All the stuff we used to look forward to — dinner out with friends, the beach vacation, date night — we don’t have those things anymore.
Looking forward to things used to provide a driving force. We used to say things like “I can’t wait until…”. And then we’d power through the hard stuff to get to the good stuff.
“Just two more weeks of work to get through before I’m on the beach with a margarita…”
“Just 2 more hours of work and I’ll be out to dinner with my best friend…”
Looking forward helps us to break up the monotony. When we look forward we feel forward motion. We feel optimistic. In fact, studies have shown that we often experience more pleasure anticipating an event than in remembering the actual event.
But we’ve stopped saying “I’m looking forward to”. Because we’ve learned the hard way that there’s no certainty. That dates shift.
Remember back in March when we thought we’d be at home for a few weeks? The dates kept being pushed out until, eventually, no timelines were given. We don’t give ourselves false hope anymore because we’ve learned it’s too painful.
NYC public schools opened last week, after months of shifting start dates, to be shut down within just a few days in many zip codes.
We’ve had to get used to the not knowing and the constant change and it’s left us a bit scarred.
We are all both the kid asking, over and over, in the back seat of the car “Are we there yet?” and the parent saying “We’ll get there when we get there.”
But we can adjust our definition of “looking forward”.
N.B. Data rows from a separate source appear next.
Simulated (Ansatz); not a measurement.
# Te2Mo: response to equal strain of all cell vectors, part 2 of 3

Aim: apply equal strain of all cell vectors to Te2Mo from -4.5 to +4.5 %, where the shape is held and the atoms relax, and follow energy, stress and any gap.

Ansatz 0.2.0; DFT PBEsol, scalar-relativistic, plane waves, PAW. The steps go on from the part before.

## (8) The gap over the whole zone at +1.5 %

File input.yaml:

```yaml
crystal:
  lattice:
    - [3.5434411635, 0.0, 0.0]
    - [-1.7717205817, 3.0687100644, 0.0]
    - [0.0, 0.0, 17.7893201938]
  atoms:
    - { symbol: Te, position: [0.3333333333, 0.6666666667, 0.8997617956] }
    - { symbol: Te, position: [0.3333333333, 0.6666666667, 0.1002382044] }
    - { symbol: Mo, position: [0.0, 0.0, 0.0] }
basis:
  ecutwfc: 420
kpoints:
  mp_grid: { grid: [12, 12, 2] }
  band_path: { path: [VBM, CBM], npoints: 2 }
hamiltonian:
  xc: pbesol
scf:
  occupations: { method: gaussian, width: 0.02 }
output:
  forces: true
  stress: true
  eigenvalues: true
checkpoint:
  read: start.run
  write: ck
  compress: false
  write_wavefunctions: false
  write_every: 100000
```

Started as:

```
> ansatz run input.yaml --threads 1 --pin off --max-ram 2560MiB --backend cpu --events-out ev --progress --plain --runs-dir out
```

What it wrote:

After all, we are becoming masters of the pivot. And we can use our newfound skills here too. So, let’s shift from looking forward in an abstract way, to when this will all be over (because who knows?), to a more concrete, realistic and actionable method.
No, you don’t know when your next vacation will be. But, you can make a conscious effort to ensure you’ve still got stuff to look forward to, even if it’s all in your house.
Here are some of the things that I look forward too. And I hope these examples can help you to come up with a list of things in your life that you can reframe as “something to look forward to” or even start something new:
- Evenings – I choose a stopping time for work each day. After that, my time is for me and my family. It’s something to look forward to daily.
- Weekends – I look forward to that moment when I set my “out of office” reply to let everyone know I’m not checking email on the weekend and will get back to them next week.
- Family movie night – We make a big deal of it. The kids get mocktails and we get cocktails. We have fun snacks that we don’t eat at any other time (like chips).
- Family “show” night – You know, where we watch TV together instead of a movie 🙂 Right now, we’re watching Community (a rewatch for us, and new to the kids).
- Regular virtual happy hours with assorted groups (family of origin, cousins, college friends, former work colleagues)
- Virtual book clubs – I’ve got two of them. And we’re having them even more frequently now.
- Favorite podcasts – For whatever reason, all my favorites have new episodes on Thursdays; I wake up Thursdays excited to download them.
Looking forward can help us to maintain productivity and balance.
If you find yourself thinking “what difference does it make if I do this project right now, I can always work on it later tonight” then you might find yourself in a situation where you are both procrastinating AND working all the time.
If you have something to look forward to, you’ll put in the work now, so you can enjoy yourself later without guilt.
It’ll stop feeling like one, big slog. And you’ll be making progress. It’s a virtuous cycle.